To understand the MIPS I instruction formats, you need to understand the MIPS pipeline and also think back to CPU implementation technology circa 1985. If you look at the diagram (you know the one), you'll see that register file reading is in the ID stage, right after IF.
For the purpose of an R-type instruction, the ID stage needs to do the following tasks:
- Determine that it actually is an R-type instruction.
- If so, tell the register file to load values from registers.
For the purpose of this discussion, it's the first task that you have to think about. If there's a lot of instruction decoding work that you have to do to even work out if you need any values from registers, this increases the delay before you can start the register reads. It also increases the complexity of the ID stage. By reserving a single opcode for all R-type instructions, you keep the complexity to a minimum.
It does seem a little strange that you dedicate five bits just to shifting. I can think of a few possible explanations. One is that it simplifies the routing (those five bits are ALWAYS fed straight into the register file, those five bits are ALWAYS fed into the barrel shifter, those six bits are ALWAYS routed through to the ALU to determine which function to perform).
They may have been thinking of introducing combined shift-left-and-add instructions in the future. This would presumably be of the form:
$d = $s + ($t << shamt)
This is a surprisingly useful instruction to have around, as any x86 assembly programmer can tell you. You can use it to implement fast multiplications by $2^s+1$ for various values of $s$, or you can use it to index arrays where the size of an element is a power of two (which is a very common case). But it's still RISC enough that you could implement it without significant penalty.
Today, we probably wouldn't think twice about having a more complex decoding stage, especially since register file accesses tend to happen later in the pipeline of a typical superscalar CPU. Many modern CPUs even do some coarse instruction decoding at the time an instruction is inserted in the L1 cache. You make the I-cache lines a few bits wider to store the extra information (thanks to Moore's Law, you have lots of transistors to waste) to make "proper" instruction decoding simpler and faster.
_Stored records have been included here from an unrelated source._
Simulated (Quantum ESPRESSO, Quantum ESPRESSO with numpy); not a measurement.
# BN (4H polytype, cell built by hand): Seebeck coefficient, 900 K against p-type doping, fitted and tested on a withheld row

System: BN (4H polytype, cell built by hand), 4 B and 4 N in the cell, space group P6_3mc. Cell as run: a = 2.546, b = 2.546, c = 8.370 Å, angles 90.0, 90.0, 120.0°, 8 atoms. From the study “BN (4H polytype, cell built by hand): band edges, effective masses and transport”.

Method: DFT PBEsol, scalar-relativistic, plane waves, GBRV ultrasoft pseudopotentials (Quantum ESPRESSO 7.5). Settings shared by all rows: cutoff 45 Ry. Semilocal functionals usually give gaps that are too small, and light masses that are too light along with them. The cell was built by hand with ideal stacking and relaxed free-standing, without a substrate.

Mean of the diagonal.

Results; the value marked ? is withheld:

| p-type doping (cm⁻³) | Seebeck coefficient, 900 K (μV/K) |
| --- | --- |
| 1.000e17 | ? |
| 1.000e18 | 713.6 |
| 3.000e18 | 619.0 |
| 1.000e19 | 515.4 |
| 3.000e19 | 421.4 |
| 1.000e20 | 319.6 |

One reason why they probably wanted to keep the opcode field as small as possible is so that it didn't penalise J-type instructions unduly. As you probably know, J-type instructions use pseudo-direct addressing. For the benefit of anyone playing along at home, I'll briefly explain it.
The address field of a J-type instruction is 26 bits. Because instructions are always 4-byte aligned, you don't need to store the least significant two bits, which means you effectively have 28 bits of address. However, the address space in MIPS I is 32-bits. So the top four bits of the jump location is taken from the program counter.
This means that you can't directly jump to a location where the most significant four bits of the PC location are different. You would have to do a more expensive three-instruction jump through a scratch register instead:
lui $r,target >> 16
ori $r,$r,target & 0xFFFF
That's not too bad today, but in 1985, it's a lot of clock cycles.
Stealing a bit from the address field would reduce the effective range of a direct jump even further. You can see how this might be too high a price to pay.